NOAA-EMC / NCEPLIBS-ncio

This is a NOAA library used by NCEP GSI system to read the GFS forecast files for use in data assimilation.
Other
1 stars 6 forks source link

segmentation fault call write_vardata when running enkf_chgres_recenter_nc on Hera #86

Open MingjingTong-NOAA opened 3 months ago

MingjingTong-NOAA commented 3 months ago

When I ran enkf_chgres_recenter_nc on Hera, I encountered a segmentation fault when enkf_chgres_recenter_nc writes out the interpolated model fields by calling write_vardata (see /scratch2/NCEPDEV/stmp1/Mingjing.Tong/gfs_cycled/logs/2022060918/enkfgdasechgres.log.0). In this run 'atmens_fcst' is linked to /scratch2/NCEPDEV/stmp1/Mingjing.Tong/gfs_cycled/enkfgdas.20220609/18/mem001/model_data/atmos/history/enkfgdas.t18z.atmf006.nc_shield. In enkf_chgres_recenter_nc, the output file is first created via call create_dataset(output_file, indset, nocompress=.true.), where output is 'atmens_fcst', and the variable data in output_file are overwritten with the interpolated model variables.

I didn't have this problem before Hera was transitioned to Rock8. I'm using the enkf_chgres_recenter_nc from the latest develop branch of https://github.com/NOAA-EMC/gfs-utils.

When I replace the data 'atmens_fcst' with that from GFS (/scratch2/NCEPDEV/stmp1/Mingjing.Tong/gfs_cycled/enkfgdas.20220609/18/mem001/model_data/atmos/history/enkfgdas.t18z.atmf006.nc), the problem is gone (see /scratch2/NCEPDEV/stmp1/Mingjing.Tong/gfs_cycled/logs/2022060918/enkfgdasechgres.log).

I don't know what't the problem with enkfgdas.t18z.atmf006.nc_shield. It has less vertical levels than GFS. I tried turn off compression or turn off quantize, while writing out the enkfgdas.t18z.atmf006.nc_shield, but they didn't work. I also have no problem visualize that file.
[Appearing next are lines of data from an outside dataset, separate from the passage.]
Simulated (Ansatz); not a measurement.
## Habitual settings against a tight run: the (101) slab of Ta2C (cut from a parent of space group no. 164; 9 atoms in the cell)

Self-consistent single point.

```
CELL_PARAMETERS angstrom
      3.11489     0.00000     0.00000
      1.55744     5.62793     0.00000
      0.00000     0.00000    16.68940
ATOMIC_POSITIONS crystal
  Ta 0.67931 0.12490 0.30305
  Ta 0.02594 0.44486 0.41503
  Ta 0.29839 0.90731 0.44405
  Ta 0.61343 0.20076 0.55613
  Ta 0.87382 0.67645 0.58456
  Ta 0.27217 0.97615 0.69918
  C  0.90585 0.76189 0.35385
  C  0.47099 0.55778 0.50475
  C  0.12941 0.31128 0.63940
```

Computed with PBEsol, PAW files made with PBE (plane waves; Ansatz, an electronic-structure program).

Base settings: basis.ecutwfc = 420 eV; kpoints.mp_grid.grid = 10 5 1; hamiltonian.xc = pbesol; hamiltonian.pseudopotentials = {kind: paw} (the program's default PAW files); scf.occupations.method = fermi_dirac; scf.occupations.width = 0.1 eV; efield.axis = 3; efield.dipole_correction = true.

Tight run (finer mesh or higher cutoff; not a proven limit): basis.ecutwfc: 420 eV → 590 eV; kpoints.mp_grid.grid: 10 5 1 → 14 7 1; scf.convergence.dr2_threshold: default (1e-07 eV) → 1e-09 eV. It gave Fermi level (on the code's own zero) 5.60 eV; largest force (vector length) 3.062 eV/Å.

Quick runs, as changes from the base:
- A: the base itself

edwardhartnett commented 3 months ago

Can you give me a copy of the data file that caused the problem?

MingjingTong-NOAA commented 3 months ago

The data that caused the problem is /scratch2/GFDL/gfdlscr/Mingjing.Tong/scrub/test/enkfgdas.20220609/18/atmos/mem001/gdas.t18z.atmf006.nc on Hera. Thanks!

MingjingTong-NOAA commented 3 months ago

@edwardhartnett Do you have anything for me to test?

edwardhartnett commented 3 months ago

Not yet...

MingjingTong-NOAA commented 3 months ago

@edwardhartnett I found a bug in write_vardata_code.f90 that causes errors when model fields are written out using write_vardata in enkf_chgres_recenter_nc and a couple of other programs using the ncio library. The problem appears when the time dimension of the output file is defined to be unlimited, which is the case for our model and GFSv16 model output. The problem is caused by the 'varshape' variable, which is used when the time dimension of the output file is unlimited.

45 else if (n == nd .and. dset%dimensions(ndim)%isunlimited) then 46 start(n) = ncount 47 varshape = shape(values) 48 count(n) = varshape(n)

The dimension of 'varshape' equals the dimension of the model fields defined in the output file (see the following line), which are spatial plus time dimensions 32 allocate(varshape(dset%variables(nvar)%ndims))

However, the dimension of 'values' passed into the subroutine does not include the time dimension in enkf_chgres_recenter_nc and other programs, which only process one time level data (the time dimension equals 1). So if 'varshape' is not initialized, the last dimension of varshape (varshape(n)) is undefined and a wrong number will be given to count(n), which caused the segmentation fault.

I made the following change, which fixed the problem.

[Mingjing.Tong@hfe07 src]$ git diff write_vardata_code.f90 diff --git a/src/write_vardata_code.f90 b/src/write_vardata_code.f90 index f55e73e..b8de5f8 100644 --- a/src/write_vardata_code.f90 +++ b/src/write_vardata_code.f90 @@ -30,6 +30,7 @@ nvar = get_nvar(dset,varname) allocate(start(dset%variables(nvar)%ndims),count(dset%variables(nvar)%ndims)) allocate(varshape(dset%variables(nvar)%ndims))

edwardhartnett commented 3 months ago

Terrific. I will put that up as a PR...